You want to keep it light--really light--but you relish a hot meal at day's end. You're sticking with simple one-pot, add water meals, and eating from the pot, or cooking in that prized titanium mug.

Still, you yearn for a nice cup of tea along with dinner.

What to do?

Orikaso has a line of folding eating sets. The mug and the bowl solve a real problem: mugs and bowls take up way too much space. And they're light weight, too: about an ounce for each. The mug and the bowl really do work, and, yes, they really do hold liquid without leaking. They don't telescope: they fold flag, and you assemble them with a simple, origami-like folding.

An added benefit to the fold-flat bowl: it's really easy to lick off the little meal remnants, making cleanup that much easier!

So, take that tea with you, and bring along an Orikaso folding mug. I've used them for more meals now than I can count, including a wonderful trek at Philmont a couple years back.

NOTE to Sean Perry (below): as another contributor noted, there seems no need to worry about durability. I've had my bowl and mug for years and use them frequently--including daily at the recently-concluded World Scout Jamboree in England (at which numerous leaders and Scouts, both from our unit and from other countries, saw the bowl and mug, marveled at them, and purchased their own sets!).

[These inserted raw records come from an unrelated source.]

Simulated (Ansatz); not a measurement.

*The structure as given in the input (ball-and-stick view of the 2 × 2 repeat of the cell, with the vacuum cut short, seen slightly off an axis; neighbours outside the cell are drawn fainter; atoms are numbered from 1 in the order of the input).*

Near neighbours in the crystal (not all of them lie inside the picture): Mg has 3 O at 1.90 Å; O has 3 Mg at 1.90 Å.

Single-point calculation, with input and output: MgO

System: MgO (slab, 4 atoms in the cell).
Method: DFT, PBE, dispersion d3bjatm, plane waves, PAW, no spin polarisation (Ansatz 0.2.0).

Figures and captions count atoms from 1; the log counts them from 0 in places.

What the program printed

Edited by ammpilot on 08/12/2007 17:24:22 MDT.

Margaret Snyder
( jetcash )

Locale:
Southern Arizona
Bowl, Plate, Cutting Board, Funnel, Moisture Sheild, etc. on 07/29/2007 23:36:24 MDT Report Post Print

Rating: 5 / 5

This little guy has so many uses! The pliability of the plastic makes it versatile. I have the Big Bowl version, about the size of one of those giant latte mugs when erected. Weighs an ounce, so light it will blow away if you're not careful. When flat has a 10" diameter, which makes a good plate and cutting board. I also use it in my pack as a barrier between my platypus sleeve and gear. It shields the gear from condensation on the bladder. Also works as a hand fan, silly hat, funnel, brainteaser for others. On first inspection I though it would split at the seams from constant folding and refolding, but is still holding strong after a year of abuse.

Bob Bankhead
( wandering_bob )

Locale:
Oregon, USA
Orikasa Folding Bowl on 07/30/2007 10:28:43 MDT Report Post Print

Rating: 5 / 5

What a joy! I too have the large bowl. No need for a separate cup, which is something of a pain to assemble. The bowl is super durable, very easy to clean; even easier to pack away - just unfold it and slide it down the inside of your pack. Even works as a cutting board - up to a point - I've cut dry sausage and cheese on it without damage. Bought one for everyone in the family. Too bad there are only two colors available.....

I looked at the plate, but it's rectangular shape is too flexible with a load in it - it bends and spills stuff. The bowl rules the roost.
Get one now; you'll never regret it.

Edited by wandering_bob on 07/30/2007 10:29:55 MDT.

Sean Perry
( shaleh )

Locale:
SF Bay Area
love 'em, use them all them time on 08/07/2007 01:53:07 MDT Report Post Print

Rating: 4 / 5

So why not just eat right from the pot? Save the weight? Because for (steps away to grab his scale....) 1.47 oz (bowl) and 1.87 oz (mug) I can use the mug flat as a plate, a holding place while cooking separate items, etc. The mug also is measured in 1/2 cup increments as well as in milliliters.

Just yesterday I made buckwheat pancakes before breaking camp. Process:
* measure half cup of pancake mix (I prep this at home and bring along enough for two or three breakfasts), add mix to bowl.
* break one egg in to mug and add enough water to reach 1/2 cup line. Whisk with fork, add to bowl. Important to do wet after dry, otherwise everything sticks in the mug.
* combine, let sit while alcohol stove warms up the fry pan/lid.
* flatten and clean out mug. Now each finished pancake has a place to go.

Their flexibility (no real pun intended) is the key. They handle boiling water. They can be cleaned with cold water and some Bronners. I just slide them down the side of my Ursack for storage.

So, why a 4 and not a 5? Some part of me is still worried a leak will appear at the joints and the product itself while definitely sturdy does not always instill confidence. That said, I own 4 full sets (plate, bowl, mug) that I bought from REI. Would be a 4.5 if I could.